Then the dayjob. I actually woke up pretty fresh and raring to go, a slight flutter in my stomach but on the whole I was pretty excited to get back to it.
About half an hour in I realised that the next few weeks are going to be either one of two things, a ruddy nightmare or a chance for me to further hone my mad dispensary skillz and possibly keep in mind a few things from our original post.
Now, my boss was worried that I was gonna get too stressed and I said something so unlike me that I had to rerun it in my head a few times afterwards. I said it was all my fault, I knew exactly what I was walking back into after my week off and that yeah, I could have come in last week and saved all the hassle.

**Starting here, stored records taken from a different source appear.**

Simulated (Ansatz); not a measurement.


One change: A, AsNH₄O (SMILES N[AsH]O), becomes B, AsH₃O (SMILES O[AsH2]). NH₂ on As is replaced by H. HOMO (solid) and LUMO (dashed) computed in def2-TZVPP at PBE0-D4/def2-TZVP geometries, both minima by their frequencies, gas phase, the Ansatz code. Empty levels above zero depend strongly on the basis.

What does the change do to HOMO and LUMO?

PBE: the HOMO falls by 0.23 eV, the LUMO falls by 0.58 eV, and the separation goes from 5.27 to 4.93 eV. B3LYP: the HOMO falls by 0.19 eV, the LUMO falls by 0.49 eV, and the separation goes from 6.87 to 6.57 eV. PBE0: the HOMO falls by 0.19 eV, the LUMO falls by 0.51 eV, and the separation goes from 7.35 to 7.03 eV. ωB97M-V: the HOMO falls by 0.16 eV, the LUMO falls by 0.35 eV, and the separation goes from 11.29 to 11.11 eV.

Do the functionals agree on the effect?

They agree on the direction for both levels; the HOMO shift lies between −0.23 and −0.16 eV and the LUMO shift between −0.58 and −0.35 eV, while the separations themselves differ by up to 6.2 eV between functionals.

This is so mad but I think that is quite possibly the single most selfless thing I've ever said to anybody, ever! lol. I meant it as the words came out, I really did, but if I'd have gone to work last week, I wouldn't be engaged now and there's a whole other mess of things I set in motion that wouldn't have happened either. I am not my dayjob, after-all.
A few hours later I ruined that, I'm my own worst enemy. Whinging on & moaning about stuff that had been missed. Anyway, the thought was there for a moment, and hopefully it will carry on being there and shut the rest down.
So yeah, there is a season for everything and it appears I'm in the 'you got this' season again. But as usual, I have a quote for that!
If God sends us on strong paths, we are provided strong shoes - Corrie ten Boom
All we have to do is remember to put them on I guess!